I have a photo and a caption in the current July / August issue of Orion. I love that on the page after me is a piece by Bill McKibben, and also in the issue work by Scott Russell Sanders. These guys have been major influences on my early environmental thinking. But to see my wife and sandhill cranes go to page 9.
I also won a $100 gift certificate from Prairie Nursery, 1st place in their photo contest for an image of a pasque flower (it's in the Flickr rotation on the top right of the blog).
I have decided to self publish my second memoir this summer--Sleep, Creep, Leap: The First Three Years of a Nebraska Garden. I went through so much wasted time and torture trying to find agents and presses for the other unpublished memoir--Morning Glory: A Story of Family and Culture in the Garden--that I just want to short circuit what seems to be a broken system and have more time to work on my Oklahoma memoir, Turkey Red (one more trip to Kansas and Oklahoma in the works). I have a PhD and MFA, tons of publications and awards, and I hear plenty of good things about my writing--in fact, SCL came close at one press. So, might as well try this.
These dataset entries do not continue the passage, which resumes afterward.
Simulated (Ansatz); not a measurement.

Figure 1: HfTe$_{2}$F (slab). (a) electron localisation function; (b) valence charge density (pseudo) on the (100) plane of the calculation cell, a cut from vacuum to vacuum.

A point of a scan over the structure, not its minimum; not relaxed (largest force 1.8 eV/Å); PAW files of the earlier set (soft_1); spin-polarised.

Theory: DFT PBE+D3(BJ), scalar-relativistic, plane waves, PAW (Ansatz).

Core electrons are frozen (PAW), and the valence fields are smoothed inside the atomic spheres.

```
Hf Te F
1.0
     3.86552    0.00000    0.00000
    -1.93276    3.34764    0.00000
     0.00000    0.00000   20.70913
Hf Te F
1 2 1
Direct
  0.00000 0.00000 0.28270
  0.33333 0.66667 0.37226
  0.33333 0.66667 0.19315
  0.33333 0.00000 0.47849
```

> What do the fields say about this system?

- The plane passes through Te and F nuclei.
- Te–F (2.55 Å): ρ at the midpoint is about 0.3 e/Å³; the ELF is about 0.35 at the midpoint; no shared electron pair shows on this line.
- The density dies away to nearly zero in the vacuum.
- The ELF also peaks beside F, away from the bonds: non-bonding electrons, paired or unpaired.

I know that self publishing can be career suicide in my profession, a professor (an unemployed one), so I won't put it on my cv. My hope is to drum up enough sales to attract an agent or press, which seems to be the new paradigm in publishing. Of course, I could fall hard on my bum, too. But so what? I've been working on a cover image for Kindle, iPad, Nook, Sony Reader, Mac, and PC. Then I will work on the difficult specs for a print-on-demand paperback. I figure the ebook will be $3-4 and the paperback $7-10 (100 pages). Sound ok? How much would you pay for either?
Here's a table of contents for Sleep, Creep, Leap.
And here's the cover image I've been playing with (trying to make it look like both a how-to horticultural book and a literary memoir):
13 comments:
I will enthusiastically buy an ebook copy of sleep/creep/leap!!!
One down, a few thousand to go Anonymous! Thanks! :) Stay tuned in August-ish.
Just found this blog a week or two ago. Love your work. You have a real talent, to be sure. As a reformed poet, midwesterner, and long-suffering English major, I applaud your work.
Keep it up!
I also see more and more bloggers publishing e-books. Is that an option for you?
I imagine your CV could carry a self-published literary book - as soon your sales figures fly! How will you advertise the new book, apart from here on your blog? Pity you didn't have flyers for your garden visitors. I am sure they would have bought, if it had been available to them.
Jim--Now, what exactly is a reformed poet? Thank you for your kind words and for saying hello!
D--Are those bloggers publishing their blogs, or real books? I've thought about offering my blog via Kindle, I know a few folks do that. My CV would be destroyed if I put "self published book" on there. You don't do that! It's not respected or even considered real, to say the least. And there are good reasons for that. Once sales fly (hahahaha choke) then I take it to an agent or press, then I get a real book--and maybe books.
I hear you Benjamin, but I think the times they are a changing beyond the ivory towers.
When I worked in the University library in Zurich one of the physics professors was mentioned, for an article on colour, in a women's magazine Annabelle. He was much amused to suddenly have so many readers!
Print on demand is another option (which you will be doing?)
No these bloggers are offering 'books' on a theme, not just their blog. Hang on ...
See top right on her sidebar?
Another one.
Garden related this time
Ah, I forgot Nan was doing one, too. Nice links. I had a popular website link to my blog a week or two ago, and I went from 80 visits a day to over 200 for a week. It was nice.
Yes, I'lll do POD (takes much longer to tweak!), but for an ebook, I'm going to pay Bookbaby $100 to properly format it for the main 4 e-readers--Nook, Sony, Apple, Kindle. I could do it myself, but as Nan points out, each one looks different so you'd have to tweak each one yourself, and I can't. Plus, I do have other books to work on!
I would buy it, and I'm usually a library-only person.
Kathy--Lovely! And with an e-version it'll be dirt cheap. Of course, I do plan on a paper copy, too, but it'll be cheap as well. Promise.
Go for it, Benjamin. Self-publishing is the new black in the book world. It seems none of the publishers has the guts to go with their instinct - they just wait until there's a consensus that the work is good.
http://www.guardian.co.uk/books/2011/jun/24/self-publishing
Victoria--Nice piece, though it makes it sound so excitedly simple. I worry a lot about my cover design, but I can't afford to spend hundreds on it. And then marketing. I think the writing will strike a note with many, but who knows? How do you get it out there when it's an e-book? And there's so very much e-noise these days!
Self publishing in no longer career suicide. I did it in 2010, and this year that same book is out by a major NY publisher. Go for it. Attract the attention your fine work deserves.